Intro: "Mocked and criticized, UC Berkeley administrators are softening their defense of the violent response by campus police against protesters, and say they hope to avoid similar aggression this week at a planned student walkout."
Berkeley campus police assault student protesters attempting to erect an Occupy Cal encampment on the UC Berkeley campus, 11/09/11. (photo: Brant Ward/SF Chronicle)
UC Looking to Avoid 2nd Clash With Protesters
13 November 11
ocked and criticized, UC Berkeley administrators are softening their defense of the violent response by campus police against protesters, and say they hope to avoid similar aggression this week at a planned student walkout.
At the same time, campus police say they are investigating their response and considering whether pepper spray and tear gas might be used in future protests.
"We're extremely disturbed by the images on the video and will work very hard to not repeat the violence on Tuesday," said Claire Holmes, associate vice chancellor of public affairs, who sits on the school's crisis management team formed last year to improve their handling of protests.
UC Police Chief Mitch Celaya said he is reviewing video and interviewing witnesses to determine whether any officers should be disciplined for unwarranted use of force.
"There are tough questions to be asked," Celaya said. "Protesters don't appear in the video to be aggressive. What were we trying to accomplish?"
Since Wednesday, video images of police in riot gear ramming batons into students who had set up an Occupy Cal encampment of seven tents - just outside police headquarters at Sproul Hall - have flown around the Web and become easy fodder for late-night comedians.
"When they say Berkeley is crunchy, I didn't know they meant the students' rib cages," TV humorist Stephen Colbert deadpanned Thursday.
On Thursday, more than 24 hours after the most violent interaction with police, Chancellor Robert Birgeneau responded with a letter to students in which he said that "police were forced to use their batons" to enforce a policy against tents.
This week's clash came 18 months after a Police Review Board issued a report criticizing the way administrators and campus police handled a demonstration in 2009, in which dozens of students seized the English Department, Wheeler Hall, as thousands more surrounded the building in the pouring rain.

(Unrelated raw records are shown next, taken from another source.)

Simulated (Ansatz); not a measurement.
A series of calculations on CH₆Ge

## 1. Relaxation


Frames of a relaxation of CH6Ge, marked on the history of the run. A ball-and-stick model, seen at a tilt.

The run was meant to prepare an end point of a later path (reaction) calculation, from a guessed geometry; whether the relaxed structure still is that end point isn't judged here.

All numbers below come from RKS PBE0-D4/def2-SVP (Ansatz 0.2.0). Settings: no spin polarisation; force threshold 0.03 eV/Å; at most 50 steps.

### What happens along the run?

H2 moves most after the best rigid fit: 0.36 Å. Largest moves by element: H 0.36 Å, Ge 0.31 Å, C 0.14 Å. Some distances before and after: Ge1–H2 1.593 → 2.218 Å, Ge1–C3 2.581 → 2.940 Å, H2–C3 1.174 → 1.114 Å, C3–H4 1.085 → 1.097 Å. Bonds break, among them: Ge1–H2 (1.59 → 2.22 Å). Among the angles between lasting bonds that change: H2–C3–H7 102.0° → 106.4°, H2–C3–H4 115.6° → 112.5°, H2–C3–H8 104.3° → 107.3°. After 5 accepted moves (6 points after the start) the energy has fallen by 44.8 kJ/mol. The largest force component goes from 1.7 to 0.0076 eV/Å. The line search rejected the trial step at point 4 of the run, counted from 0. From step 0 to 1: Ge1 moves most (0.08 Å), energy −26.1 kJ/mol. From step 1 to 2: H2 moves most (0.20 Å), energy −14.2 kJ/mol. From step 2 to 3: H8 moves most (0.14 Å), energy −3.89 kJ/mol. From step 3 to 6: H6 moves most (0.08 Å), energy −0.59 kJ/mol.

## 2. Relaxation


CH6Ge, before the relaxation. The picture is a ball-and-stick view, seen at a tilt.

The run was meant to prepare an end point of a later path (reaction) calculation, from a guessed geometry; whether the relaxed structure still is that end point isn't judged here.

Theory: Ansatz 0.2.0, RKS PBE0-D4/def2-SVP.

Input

Overwhelmed administrators were unable to communicate a clear strategy. Poorly trained officers used batons and metal barriers as weapons against the surging, angry students.
The review board recommended several improvements for future "group acts of civil disobedience" on campus.
All dealt with communication strategies, better preparation and clearer policies. The report's authors used the word "violence" with reference to students. Police actions were characterized as "force." But there were no recommendations addressing how police should use it.
Celaya said Friday that last week's police response was more coherent than it had been two years earlier - and so was communication. Students had no doubt that they were breaking the university's rule against setting up tents. Yet students persisted.
"I hate to say this," Celaya said, "but the confrontation was almost inevitable."
On Wednesday and Thursday, campus police kept an eye on hundreds of defiant but peaceful students on Sproul Plaza but mainly let them alone as they participated in Occupy activities and planned for Tuesday's walkout, when they will protest rising tuition. Students also intend to demonstrate at next week's meeting of the University of California regents in San Francisco to protest "the 1 percent" running UC.
It was when students set up tents on three occasions that UC police and Alameda County sheriff's deputies swarmed in to forcibly remove them.
As students linked arms to "defend" the encampment, police and deputies prodded and rammed batons into the human chain. They pulled protesters by the hair and hurled some of them to other officers who cuffed their wrists in plastic ties. The sound of screams could be heard above hundreds chanting: "Stop beating students!"
Over two days, 40 protesters were taken into custody. Most were released within a day, many complaining of bruises and lacerations.
"My neck and back are so sore," said Zak Habash, a civil engineering major, who still wore his jail ID band. A thin young man, Habash said he was tackled by an officer twice his size as he clung to tent poles Wednesday. He said an officer grabbed his camera and stomped it.
After he and six others were arrested and taken into the basement of Sproul Hall, Habash said an officer "kicked my legs out from under me" before putting him in a room by himself, where he said he spent hours praying and singing.
Another arrestee, rhetoric major Zahide Atli, also described seeing Habash kicked by police.
"Their use of force was unnecessary," Atli said.
Celaya said officers chose not to use pepper spray and tear gas on protesters last week because the effects can be worse than using batons.
But as police plan for this week's protests, Celaya said, "I'm looking at it."